Five-year visa now on offer

If you are bored with visa runs or are too young for a retirement visa, here’s a novel way of spending long periods of time in the Land of Smiles.  In a bid to save the failing Elite Card scheme, Thailand Privilege Card Company (TPC) is now hoping to sell foreign membership through a major real estate developer with a five-year visa as a perk.


The Elite Card, brainchild of Thaksin Shinawatra when in office 10 years ago, is believed to be the world’s first national membership card. It never really took root and has been very nearly cancelled by several governments in the last five years.
Early promises that Elite Card holders would be able to own land in their own name proved false, and various other perks–such as discounts at spas and golf courses–never lived up to their promises.  The cost to foreigners was one million baht, later raised to two million, with the main attraction being a three-month renewable visa for a five year period.

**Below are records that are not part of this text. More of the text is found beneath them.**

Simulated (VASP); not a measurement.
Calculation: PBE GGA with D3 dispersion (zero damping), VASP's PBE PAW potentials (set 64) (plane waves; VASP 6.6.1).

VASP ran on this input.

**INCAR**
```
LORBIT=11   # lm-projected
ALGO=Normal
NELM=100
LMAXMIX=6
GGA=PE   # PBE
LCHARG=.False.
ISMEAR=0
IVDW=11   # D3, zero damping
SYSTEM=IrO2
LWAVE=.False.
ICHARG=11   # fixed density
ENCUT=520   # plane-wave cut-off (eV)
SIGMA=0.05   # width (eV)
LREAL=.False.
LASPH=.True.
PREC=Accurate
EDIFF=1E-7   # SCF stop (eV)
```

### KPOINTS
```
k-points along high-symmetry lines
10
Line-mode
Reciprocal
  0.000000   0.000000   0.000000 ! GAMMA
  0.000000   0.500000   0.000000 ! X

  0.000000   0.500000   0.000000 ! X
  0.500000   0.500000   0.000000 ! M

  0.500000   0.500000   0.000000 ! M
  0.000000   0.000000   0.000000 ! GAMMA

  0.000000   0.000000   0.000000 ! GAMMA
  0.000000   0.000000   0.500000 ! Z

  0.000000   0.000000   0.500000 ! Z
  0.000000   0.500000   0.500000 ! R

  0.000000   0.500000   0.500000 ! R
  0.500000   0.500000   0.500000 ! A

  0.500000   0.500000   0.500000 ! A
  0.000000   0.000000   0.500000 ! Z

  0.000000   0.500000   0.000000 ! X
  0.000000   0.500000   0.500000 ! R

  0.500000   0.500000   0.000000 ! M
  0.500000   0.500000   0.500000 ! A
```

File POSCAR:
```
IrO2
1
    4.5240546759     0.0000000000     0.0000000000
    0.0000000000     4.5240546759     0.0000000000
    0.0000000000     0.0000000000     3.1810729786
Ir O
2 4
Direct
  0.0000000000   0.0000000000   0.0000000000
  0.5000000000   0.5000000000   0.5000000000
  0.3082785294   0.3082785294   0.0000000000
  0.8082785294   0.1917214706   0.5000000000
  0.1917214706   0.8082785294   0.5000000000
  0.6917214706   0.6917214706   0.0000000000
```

The Tourism Authority of Thailand (TAT), sole owner of TPC, is now selecting a real estate partner to launch the co-branded Elite membership cards.  The developer will be allowed to design his own card package to sell with the units.  The cost will be a one-off one million baht plus an annual service charge of 20,000 baht.  To qualify, foreigners must invest–as individuals–in Thai real estate.
The incentive is a new five-year visa, renewable on an annual basis subject to security checks, and special airport services such as fast-track immigration.  TAT believes that the Elite Card will become an interesting new marketing tool to attract foreign investors to make a stake in the Thai property business.
Meanwhile, TAT will continue to sell its own regular (non-branded) Elite packages but with a fee of two million baht and a 20,000 baht annual management fee. There are currently 2,534 existing cardholders under the old regulations; their membership term has been slashed from lifetime to 20 years, a span which also applies to the new-generation cards.
Critics say that the Elite Card will still be hard to sell and that the real estate angle is probably a shot-in-the-arm measure to try and revive a forlorn prospect.  There is a stubborn feeling in the travel industry that there are not enough foreign visitors with mega-cash to spare to spend on a card which is yet to identify its commercial worth.
A major Pattaya real estate developer said, “If the government wants to market the Elite Card on a feasible basis, they should announce that its main perk would be to allow limited working without a work permit.  The My Second Home scheme in Malaysia allows foreign investors and retirees to work hassle-free for up to 20 hours a week.”